Sunday, January 3, 2016

Perplexed, Confused, Angry

I keep hearing and believing that the faith of Islam is one of peace, love and understanding. Or those are lyrics to a John Lennon song or maybe George Harrison. Even there I am not sure. So when I read the news about the factions of Islam that behead, brutally murder and of course imprison and sexually assault young women as part of the faith they believe binds them I have a problem.

The problem is that conventional Islam seems to practice many of the same behaviors. So while I don't agree with walling off the country and refusing Immigrants/Migrants/Refugees, even there the name of which we refer is equally confusing, I wonder what that means when these war torn abused people will do when they arrive and how will they assimilate and integrate into communities that have diversity in every sense of the word?

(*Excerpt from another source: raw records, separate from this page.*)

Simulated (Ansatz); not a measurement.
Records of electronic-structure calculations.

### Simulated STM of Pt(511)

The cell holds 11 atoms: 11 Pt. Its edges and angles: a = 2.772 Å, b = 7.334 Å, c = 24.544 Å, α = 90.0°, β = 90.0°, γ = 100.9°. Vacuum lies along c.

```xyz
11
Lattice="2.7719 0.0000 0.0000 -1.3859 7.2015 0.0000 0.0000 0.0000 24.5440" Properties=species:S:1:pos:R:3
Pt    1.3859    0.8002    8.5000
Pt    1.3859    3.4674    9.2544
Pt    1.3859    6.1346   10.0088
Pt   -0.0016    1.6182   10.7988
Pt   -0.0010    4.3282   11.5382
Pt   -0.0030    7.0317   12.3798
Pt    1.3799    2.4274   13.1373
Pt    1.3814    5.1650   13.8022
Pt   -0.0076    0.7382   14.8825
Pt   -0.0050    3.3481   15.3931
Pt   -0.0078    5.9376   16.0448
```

I have written about Norway and their requirement that the men take a class on women and understanding the nature of their country when it comes to sexual expression, behavior and gender identity and roles. I somehow cannot believe that a lifetime of training, belief and practice is suddenly eradicated upon arrival or completion of a class.

When I read of this story of a young Afghan woman's brutal murder I noted that the perpetrators were men, there was no crime and the level and depth of aggression and violence was extreme. One could say it is mob behavior where group think takes over without understanding of the greater meaning of the action. But it is one of many stories where young women are accused and punished from stoning to death to acid in their face for wanting an education.

Something tells me that men who practice said behaviors will take more than a class or two to understand what that means when one lives in a Democracy. And the reality is that they won't openly practice this but they will live in isolation, socialize with their own and never fully belong. And with that comes disenfranchisement and a need to find those who feel the same way and that ends up in the same expressions we have seen in America, Europe and the Middle East.

Then we have this story about the women refugees and the sexual abuse by their fellow refugees, their husbands, and of course the men who are their agents to freedom. We have heard similar stories and one only needs to be reminded of the UN Peacekeepers who did the same to those under their protection.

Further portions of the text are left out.